Field system, Thomondtown, Co. Dublin
Co. Dublin |
Ritual/Ceremonial
On a July afternoon in 2019, a satellite passing over north County Dublin captured something that ground-level visitors would almost certainly walk past without noticing: the ghost of an ancient field system pressed faintly into a large arable field near Thomondtown.
The marks appear not as raised earthworks but as cropmarks, positive ones, meaning the vegetation above buried features grows slightly differently to the surrounding crop, betraying the lines of boundaries and enclosures that have otherwise vanished entirely from the surface. It is the kind of archaeology that only reveals itself from altitude, in the right season, under the right conditions.

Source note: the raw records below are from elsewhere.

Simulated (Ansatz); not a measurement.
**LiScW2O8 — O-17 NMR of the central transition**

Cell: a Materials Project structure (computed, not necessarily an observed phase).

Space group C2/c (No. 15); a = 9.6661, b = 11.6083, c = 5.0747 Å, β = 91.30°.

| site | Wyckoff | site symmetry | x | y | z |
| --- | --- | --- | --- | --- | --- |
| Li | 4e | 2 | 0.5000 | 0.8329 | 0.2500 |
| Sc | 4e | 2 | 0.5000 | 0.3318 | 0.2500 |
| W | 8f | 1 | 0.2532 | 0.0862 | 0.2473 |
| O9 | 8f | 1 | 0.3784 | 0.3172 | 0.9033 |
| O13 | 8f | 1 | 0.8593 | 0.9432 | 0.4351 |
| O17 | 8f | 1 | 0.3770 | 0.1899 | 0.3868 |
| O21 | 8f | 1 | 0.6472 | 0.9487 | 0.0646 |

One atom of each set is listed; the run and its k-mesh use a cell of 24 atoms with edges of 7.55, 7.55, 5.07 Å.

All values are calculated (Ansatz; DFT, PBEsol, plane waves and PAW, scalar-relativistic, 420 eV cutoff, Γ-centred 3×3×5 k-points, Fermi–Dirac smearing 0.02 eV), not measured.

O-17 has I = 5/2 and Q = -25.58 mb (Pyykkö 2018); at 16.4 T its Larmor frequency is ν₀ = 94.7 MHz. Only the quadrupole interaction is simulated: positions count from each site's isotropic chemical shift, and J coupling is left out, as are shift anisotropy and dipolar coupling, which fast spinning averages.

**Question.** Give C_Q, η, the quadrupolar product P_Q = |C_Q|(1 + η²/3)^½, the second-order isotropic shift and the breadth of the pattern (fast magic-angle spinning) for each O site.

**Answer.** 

The site sits approximately 1.29 kilometres southeast of the Gracedieu ecclesiastical complex, a cluster of early Christian and medieval religious monuments recorded under the Sites and Monuments Register reference DU007-015001. That proximity is worth pausing on. Gracedieu, in north County Dublin, takes its name from a medieval nunnery, and the wider landscape around it was shaped by centuries of monastic land management and later ecclesiastical landholding. The field system at Thomondtown likely reflects some portion of that longer agricultural story, though the cropmarks themselves offer no firm date. What the imagery compiled by Tom Condit does show, clearly if fragmentarily, is a series of both linear and curvilinear features running to the east and southeast of a nearby enclosure, recorded separately as DU008-118. Linear features typically indicate field boundaries or drainage channels; curvilinear ones often suggest earlier, pre-medieval organisation of the land. An unnamed stream running west to east lies roughly 144 metres to the south, which would have made this ground attractive for cultivation across many centuries.
The site is not accessible as a visitor destination in any formal sense, and there is nothing to see at ground level. The M1 motorway runs approximately 320 metres to the east, and the field itself is working arable land. The cropmarks are visible on Google Earth using the July 2019 imagery, and that is realistically the best view most people will get. For those interested in the broader landscape, the Gracedieu complex to the northwest offers a more tangible focus, and the relationship between that ecclesiastical site and the agricultural traces at Thomondtown gives both a little more meaning when considered together.